D.C. Celebrates Emancipation Day, Nation Gets Extension on Taxes
The district's public holiday is one of 3 reasons tax day is ever moved.
April 15, 2011 -- Wondering why your taxes are due three days later - April 18 this year? It's because city workers in D.C. have the day off to celebrate Emancipation Day.
On April 16, 1862, Washington, D.C. became the first city in America to have slavery abolished by the federal government. City employees are celebrating Friday with an unpaid furlough day.
The official celebration of the holiday is today, so that means no school, no parking tickets and no trash pick-up for residents of the district, but for the nation it means the tax filing deadline is pushed back to midnight on Monday. The filing deadline is only changed if it falls on Emancipation Day, a Sunday or during a presidentially-declared disaster such as Hurricane Katrina.
"Emancipation Day kind of has a double meaning for D.C. It commemorates the emancipation of slaves... but also has a symbolic meaning is as far as D.C. being emancipated, eventually, from federal government control over local issues," said Rob Marus, a spokesman for the mayor's office who spoke to ABC News despite having the day off.
Washington's unpaid furlough day is intended to help ease the district's budget problems. The city council passed an emergency budget provision in late 2010 establishing four already-celebrated public holidays, including Emancipation Day, as furlough days where city employees would not be paid. This provision will save the district $19 million in 2011.

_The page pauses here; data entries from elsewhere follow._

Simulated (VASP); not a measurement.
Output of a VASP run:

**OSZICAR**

Mayor Vincent Gray is celebrating the day by appearing at a rally for DC voting rights. Gray is fresh out of jail from being arrested Monday for a similar protest. He is again expected to speak out against the continuing resolution passed by Congress yesterday to fund the rest of 2011. The bill determined D.C.'s budget and includes several riders Gray and many district residents strongly oppose.
Gray will continue his "line of rhetoric about that being unfair to us. We're being used as a bargaining chip in negotiations and political football," Marus said.